Why do you need that many knitting needles?
Each Wednesday, I post a snapshot of the projects I’m working on, and where my brain is at.
This week, I’m still knitting away on my free-form stockinette thing. What it will become is still to-be-determined. And I’m still finding the act of curling string into loops incredibly comforting in it’s consistency.
I still have a pile of ends to weave in. But today, I wanted to write about materials, and how they influence our experience of making.
Because this week, I switched my project from wooden knitting needles to metal ones, and it’s making for an exponentially more enjoyable knitting experience.
I have a lot of knitting needles. And a lot of sewing needles. And a lot of scissors.
(Not to mention a lot of fabric, fiber, yarn, clothes, books, and papers.)
Occasionally, someone (usually a “non-maker” aka muggle) will comment on the multitudes that I have.
“Do you really need that much yarn? That much fabric?”
“How many scissors?”
“Metal, AND wood, AND plastic knitting needles? How many sizes?”
And the answer is “of course.”
Of course, I have that much yarn, that much fabric, that many scissors, needles in many types.
Could I stand to let go of some things? Of course, who couldn’t?
Will I still have many, and multitudes? Of course I will, I make things out of stuff.

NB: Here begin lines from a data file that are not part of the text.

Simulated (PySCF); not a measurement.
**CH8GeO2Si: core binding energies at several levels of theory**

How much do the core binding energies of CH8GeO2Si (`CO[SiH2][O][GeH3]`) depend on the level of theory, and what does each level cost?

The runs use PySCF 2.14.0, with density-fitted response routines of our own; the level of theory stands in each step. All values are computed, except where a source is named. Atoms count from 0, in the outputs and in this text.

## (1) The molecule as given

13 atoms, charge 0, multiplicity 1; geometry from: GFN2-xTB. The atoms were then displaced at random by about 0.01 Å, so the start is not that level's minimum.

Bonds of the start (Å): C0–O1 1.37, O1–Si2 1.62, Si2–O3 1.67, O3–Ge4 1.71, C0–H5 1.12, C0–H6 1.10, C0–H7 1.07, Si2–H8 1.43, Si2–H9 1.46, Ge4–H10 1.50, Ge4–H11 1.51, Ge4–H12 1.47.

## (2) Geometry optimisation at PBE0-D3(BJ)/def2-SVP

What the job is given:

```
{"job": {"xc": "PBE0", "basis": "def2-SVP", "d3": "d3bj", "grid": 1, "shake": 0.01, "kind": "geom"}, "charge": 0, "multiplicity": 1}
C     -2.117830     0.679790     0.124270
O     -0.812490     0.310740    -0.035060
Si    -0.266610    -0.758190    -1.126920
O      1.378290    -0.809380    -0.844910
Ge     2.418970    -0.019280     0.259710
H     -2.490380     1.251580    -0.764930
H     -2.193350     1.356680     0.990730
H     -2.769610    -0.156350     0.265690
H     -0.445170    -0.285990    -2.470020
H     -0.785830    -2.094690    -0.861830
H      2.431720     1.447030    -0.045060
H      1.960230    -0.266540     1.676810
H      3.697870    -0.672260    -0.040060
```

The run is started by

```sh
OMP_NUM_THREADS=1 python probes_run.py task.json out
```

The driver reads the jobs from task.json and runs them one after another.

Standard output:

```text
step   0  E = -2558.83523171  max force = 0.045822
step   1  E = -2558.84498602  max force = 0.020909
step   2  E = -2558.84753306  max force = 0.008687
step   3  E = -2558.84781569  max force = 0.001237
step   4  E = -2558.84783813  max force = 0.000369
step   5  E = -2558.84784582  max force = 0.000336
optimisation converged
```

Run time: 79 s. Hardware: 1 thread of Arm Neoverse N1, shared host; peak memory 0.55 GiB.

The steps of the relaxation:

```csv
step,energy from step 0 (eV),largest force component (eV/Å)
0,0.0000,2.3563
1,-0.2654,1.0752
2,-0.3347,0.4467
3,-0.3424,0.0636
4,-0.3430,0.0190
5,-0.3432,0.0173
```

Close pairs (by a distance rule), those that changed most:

I make things out of stuff, and making requires materials plus tools.
And the tools we use make a difference in how we experience the making.
Can you knit something beautiful if your yarn catches on your needles? Of course you can.
Will the experience of knitting that something be enjoyable? Not so much.
And ultimately, making is a much about the process of making the object, as it is about the object you end up with.